Blog Post: High Performance Sport is Good Sport

Recently, I attended a think tank supported by Canada’s Own the Podium (OTP), designed to explore what it will take to enhance the culture of sport and sport teams in Canada. Culture is an important high performance factor and presents an additional opportunity to enhance performance in our quest for excellence.

OTP is a not-for-profit organization that prioritizes and determines investment strategies for National Sport Organizations in an effort to deliver more Olympic and Paralympic medals for Canada. What the leaders of OTP are finding is that winning medals involves more than mental and physical training; there is a social or cultural element to winning as well. A strong team culture is crucial to performance.

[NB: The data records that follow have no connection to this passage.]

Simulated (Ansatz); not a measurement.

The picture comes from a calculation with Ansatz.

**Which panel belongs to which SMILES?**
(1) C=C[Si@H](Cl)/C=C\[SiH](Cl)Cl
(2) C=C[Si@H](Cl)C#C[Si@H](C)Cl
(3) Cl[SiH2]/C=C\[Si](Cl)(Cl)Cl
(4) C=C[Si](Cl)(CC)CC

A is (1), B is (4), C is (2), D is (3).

Cultural strength is the degree to which a group of individuals acts in alignment with their shared purpose and values. Cultural strength is authentic practice. When a team is clear on their shared purpose and values, and they consistently ‘walk the talk’ by fully living those values in their daily practice, behaviours, communication, and actions, they create a level of clarity, confidence, trust, and commitment that then enables and fosters focus, intensity, and personal growth.

In contrast, cultural weakness is demarcated by contradiction, incongruity, inconsistency, and misalignment between what is said and what is done. For instance, when a coach says s/he values development, yet does not provide opportunities for development, does not reward development, and does not acknowledge development, then the coach is creating cultural fractures in the team and performance landscape. Inconsistent messages cause athletes to feel less supported, clear, trusting, and confident. Athletes will waste energy and focus by questioning their experience, the coaching practice, their performance, and expectations. Reduced focus and confidence impacts performance negatively.

Other researchers would call such inauthenticity ‘poor coaching‘ and clearly we should simply strive to foster good coaching; but in order to identify what makes a ‘good coach’, it is important to understand the factors at play and the impacts ‘poor coaches’ can have.

We know that a good coach strives for excellence in all ways and operates authentically in alignment with the shared values and purpose of the team. But what values are good values? And what is the purpose of sport? What if a coach values ‘breaking down an athlete in order to build them up’ and lives these values consistently by depriving, neglecting, berating, harassing and bullying their athletes? We know that bullying has a negative impact on performance. What if the purpose of sport is to only win medals? Then we slide down a slippery slope of assuming that medals are more important than human beings and community.

A growing cultural value in sport is ‘winning’ and to win at all costs. Currently, winning trumps health, safety, and respect. Winning at all costs is not winning; reaching the podium with the help of anabolic steroids is not winning; reaching the podium in a state of physical injury or mental illness is not winning; reaching the podium under duress of bullying, abuse, or harassment is not winning. By valuing winning over anything else, we actually lose more than medals; we lose kids because they drop out, we lose participation in sport, we lose confidence, self-efficacy, motivation, intensity, performance, and persistence. The reputational cost to sport is tremendous. With winning as our core purpose and value, we may in fact lose sport.

Therefore, what the leaders of OTP are also finding through exploring the nature and value of cultural strength, is that winning involves more than medals. A medal is one measure of winning, but not the whole measure. True winning includes integrity – reflecting one’s physical, emotional, and mental integrity as well as one’s integrity of character.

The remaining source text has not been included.